Is it Legal to Own a Still in Indiana ?
Yes you can own a still in Indiana but only for the purpose of distilling no alcoholic products.
The Law states that Indiana Code (IC) 7.1-5-6-1 provides that “It is a Class C misdemeanor for a person to knowingly own, have in his possession or under his control, or use a still or distilling apparatus for the manufacture of liquor, except as otherwise provided in this title”.
This law is aimed at the still and related equipment used for the manufacture of alcohol, so it’s a question of evidence. If they can prove you were using it to produce Moonshine the still is then illegal. The still in this case would be subject to seizure.
Penalty for Possession of an Illegal Still?
The State of Indiana can:
- Issue a warrant to search a house or other place for alcohol, an alcoholic liquid or substance, a still, a distilling apparatus, a tobacco product, or another article that is being possessed, kept, sold, bartered, given away, used, or transported in violation of this title”. Please note that this applies to alcohol, equipment and any vehicles used for transporting it.
- They can seize additional items such as Vehicles used in the transporting of illegal alcohol may be seized and property.
What is the penalty for possessing or selling illegally produced spirits without a permit?
- Indiana Code Section 7.1-5-4-1 provides that “It is a Class C misdemeanor for a person to sell, barter, give away, or possess, an alcoholic beverage, knowing that all taxes due the state on it are not paid”.
- The charge would be (felony, misdemeanor, etc.)
- The Maximum fine is $500
- The Maximum Jail time is up to 60 days
- They can also Seize your property involved in the crime.
Below is a few cases in Indiana where people have been arrested for Distilling Moonshine. These should give you an idea of the Penalties.
Selling moonshine equipment on Craigslist will get you arrested
A message to Indiana moonshiners: Don’t sell your equipment online. Not quite yet.

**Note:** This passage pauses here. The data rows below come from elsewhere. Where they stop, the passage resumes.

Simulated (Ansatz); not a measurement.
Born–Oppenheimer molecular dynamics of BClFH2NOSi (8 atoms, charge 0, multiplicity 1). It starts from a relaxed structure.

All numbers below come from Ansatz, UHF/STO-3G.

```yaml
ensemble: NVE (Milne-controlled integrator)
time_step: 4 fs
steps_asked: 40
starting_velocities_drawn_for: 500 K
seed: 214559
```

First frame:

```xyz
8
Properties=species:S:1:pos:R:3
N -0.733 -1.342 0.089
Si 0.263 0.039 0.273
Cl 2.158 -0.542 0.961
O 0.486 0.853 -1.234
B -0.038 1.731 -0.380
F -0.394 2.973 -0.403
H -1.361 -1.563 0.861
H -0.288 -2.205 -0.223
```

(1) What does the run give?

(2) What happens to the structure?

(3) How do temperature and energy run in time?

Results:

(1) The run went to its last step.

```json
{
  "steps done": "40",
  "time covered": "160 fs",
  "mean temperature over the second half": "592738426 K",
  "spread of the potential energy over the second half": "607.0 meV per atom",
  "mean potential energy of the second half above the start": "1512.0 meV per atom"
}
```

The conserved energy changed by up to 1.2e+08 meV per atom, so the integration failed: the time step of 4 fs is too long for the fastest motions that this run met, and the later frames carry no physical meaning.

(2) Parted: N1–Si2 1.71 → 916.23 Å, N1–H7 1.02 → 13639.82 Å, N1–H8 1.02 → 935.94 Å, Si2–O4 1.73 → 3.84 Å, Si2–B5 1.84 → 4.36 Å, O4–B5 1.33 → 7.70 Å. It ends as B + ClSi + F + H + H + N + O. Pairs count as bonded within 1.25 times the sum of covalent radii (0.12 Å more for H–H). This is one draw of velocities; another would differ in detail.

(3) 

Because it’s still illegal to sell your ‘shinin’ equipment, and yes, that includes putting it on Craigslist.
Police arrested Curtis A. McNutt, 30, for offering what he called a “moonshine still,” on the online classifieds side, according to local news station WLFI. McNutt included everything one needs to convert a low-alcohol mash into mountain dew: a 20 liter pot, a five-gallon bucket, air locks, and most importantly, copper wiring.
While it’s legal to produce limited quantities of beer and wine in the U.S., distilling—the act of heating up fermented mash and capturing alcohol as it evaporates—is still prohibited without a commercial license. Indiana is actually trying to fix that law; the state House just passed a resolution to offer an artisan’s distilling permit. But it’s not passed yet, and it might conflict with federal law.
Police said they began their investigation of McNutt after receiving an anonymous tip.
Perhaps, if they’re interested in busting potential moonshiners from their Craigslist posts, they should go to the source. As of this writing, the state has five stills for sale on Craigslist nearby.
Austin Man Arrested For Making Moonshine
Indiana State Excise Police officers cited a southern Indiana man this afternoon on charges related to distilling liquor without a permit.
Excise officers issued three summonses to Billy J. Morris, 52, of Austin, Sunday afternoon.
Morris faces preliminary charges of Possession of Unlicensed Equipment for production of alcoholic beverages, Non-Permittees Unauthorized Dealings and Sale of Untaxed Alcoholic Beverages. Officers also seized a still and other items used to manufacture liquor.
Morris will appear in Scott County Superior Court.
“It appears the popularity of producing alcohol has increased since the process was shown on the Discovery Channel show Moonshiners,” Superintendent Matt Strittmatter said. “Alcohol produced for human consumption is a very precise process, and if it not produced properly, it results in wood alcohol which, if consumed, can result in a serious health risks or death. State Excise officers will continue to investigate the illegal production of alcohol, so the health and well-being of Indiana citizen is ensured.”
As the enforcement division of the Indiana Alcohol and Tobacco Commission, the primary mission of the Indiana State Excise Police is to promote public safety by enforcing Indiana’s Alcoholic Beverage Code. While excise officers have the authority to enforce any state law, they focus primarily on alcohol, tobacco and related laws.